Sunday, 24 February 2008

Well worth a read

Sit down and take 10 minutes to read this article. The link came from here.

It's all about checklists, and how they can save your life if you end up in intensive care one day.

Such a simple concept - the checklist - but so difficult to put into everyday use.

I used to manage an area where my team was looking after a lot of equipment, and it seemed that half the time, I'd arrive at the office to find that some disaster had erupted because something had failed overnight and no one had noticed until users started callin gup to report problems.

So I implemented two checklists - one for the guys that arrived before 7am (the office staff didn't start until a bit after that, so they had time to do the morning checklist before the rush started) and one for those that closed up for the night.

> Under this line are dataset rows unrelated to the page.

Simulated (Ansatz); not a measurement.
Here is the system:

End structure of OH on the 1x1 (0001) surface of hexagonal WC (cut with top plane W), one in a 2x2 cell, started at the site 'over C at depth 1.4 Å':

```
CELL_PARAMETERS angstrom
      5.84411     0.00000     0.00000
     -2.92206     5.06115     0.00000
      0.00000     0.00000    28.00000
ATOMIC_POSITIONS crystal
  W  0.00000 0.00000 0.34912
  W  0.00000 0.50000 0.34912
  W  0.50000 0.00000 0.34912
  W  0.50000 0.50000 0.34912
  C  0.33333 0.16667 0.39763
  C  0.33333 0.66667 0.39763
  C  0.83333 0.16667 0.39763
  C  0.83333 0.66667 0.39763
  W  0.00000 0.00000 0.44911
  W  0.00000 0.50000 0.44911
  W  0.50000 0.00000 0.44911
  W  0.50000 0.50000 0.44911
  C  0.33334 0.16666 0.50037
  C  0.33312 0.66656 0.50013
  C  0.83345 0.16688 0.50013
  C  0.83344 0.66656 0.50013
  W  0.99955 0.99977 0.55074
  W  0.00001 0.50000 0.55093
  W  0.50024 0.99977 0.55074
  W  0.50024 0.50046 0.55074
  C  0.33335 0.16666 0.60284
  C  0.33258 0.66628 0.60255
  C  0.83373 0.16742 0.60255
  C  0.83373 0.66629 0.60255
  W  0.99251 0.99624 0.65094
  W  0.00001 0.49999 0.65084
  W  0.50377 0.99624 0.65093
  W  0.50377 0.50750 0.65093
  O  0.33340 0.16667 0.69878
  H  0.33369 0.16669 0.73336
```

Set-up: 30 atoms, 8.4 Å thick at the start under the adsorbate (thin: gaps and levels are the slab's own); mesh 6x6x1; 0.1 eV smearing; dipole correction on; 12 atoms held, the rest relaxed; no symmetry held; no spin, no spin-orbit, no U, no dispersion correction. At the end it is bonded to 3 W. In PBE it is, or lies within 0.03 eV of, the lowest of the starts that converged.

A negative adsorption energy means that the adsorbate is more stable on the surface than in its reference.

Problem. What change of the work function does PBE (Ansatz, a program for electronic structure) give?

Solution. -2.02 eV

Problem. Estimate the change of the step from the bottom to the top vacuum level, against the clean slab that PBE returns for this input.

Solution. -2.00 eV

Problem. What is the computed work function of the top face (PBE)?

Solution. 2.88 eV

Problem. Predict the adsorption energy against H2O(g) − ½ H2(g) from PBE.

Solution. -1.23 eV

I found that when the checklists were used, the number of morning fuck-ups that we faced fell quite substantially, because the guys found problems before the users did, and were able to fix them before the days work began. It made life much more peaceful.

But could I convince everyone to use them?

No.

I had about 8 people working for me at that time, and only 3 could be relied on to run the checklist at the start or finish of every shift. The rest just couldn't be bothered - even if we struck a problem because they didn't run the checks. Nothing I did could make them see sense.

And no, I was not working in a nuclear power plant or a bio-weapons factory.

I have since drawn the conclusion that in some areas, running checklists has to be made part of the job description of particular staff, and failing to run them should be a sackable offence.

Of course my checklists could not last forever. I moved on to a different role after a while, and handed over my team to another manager. I handed over all the checklists, and he looked at them and then filed them in the round filing cabinet next to his desk. His tenure of course was marked by disaster after disaster, but our boss couldn't see that his failure to follow processes - or even write down some processes - was part of the problem.

I called him "fuckwit". With good reason.

In my next role, I wrote some more procedures and checklists. I then moved on again and handed them to the new guy.

He also declined to use them, and a cruisy role for me turned into perpetual crisis management for him - which is how some people like to spend their working day. If they're not having a crisis, they don't feel like they are doing anything. Pity that their crisis has to fuck up everything around them, and make my workday a misery. I called that bloke "suckhole dickhead".

I just like things to work properly. Is that too much to ask?